To catch the sunset through the hole on New Year’s Day it was necessary to take the photograph at 3.15 pm, standing a little to the left of the stone. Perhaps the alignment with the sun would be exact at the winter solstice, ten days earlier, an indication of the care and precision with which the massive stone was erected. If so, then North Ronaldsay’s ‘stan stane’ should join Maeshowe in showing, in its unique way, the significance of the winter solstice in neolithic culture.
This is extremely interesting, and we’re going to follow up with further links.
And for another opening into Orkney’s archaeoastronomy, there’s a particularly interesting section on Sigurd Towrie’s Orkneyjar site. The site itself is recognised as one of the finest places anywhere for insights and information into Orkney’s past. It’s always up with the latest news, and provides authoritative assessments of developments.
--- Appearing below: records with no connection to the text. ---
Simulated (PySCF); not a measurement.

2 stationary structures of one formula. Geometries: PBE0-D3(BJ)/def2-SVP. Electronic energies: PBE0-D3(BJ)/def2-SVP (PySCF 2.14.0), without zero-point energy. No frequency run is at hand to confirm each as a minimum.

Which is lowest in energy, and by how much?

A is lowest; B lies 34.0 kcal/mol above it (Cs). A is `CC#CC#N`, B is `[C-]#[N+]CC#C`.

Sigurd has been looking at the conclusions coming from some other areas where stone circles are found, which suggest a layout on the ground that maps parts of the constellation of Orion. He’s looked at the three Orkney stone circles of Bookan, Brodgar and Stenness, and argues that these could be laid out in the shape of the stars of Orion’s Belt.
The argument is careful and clear, the approach thoughtful, and it really opens up some fascinating directions for investigation.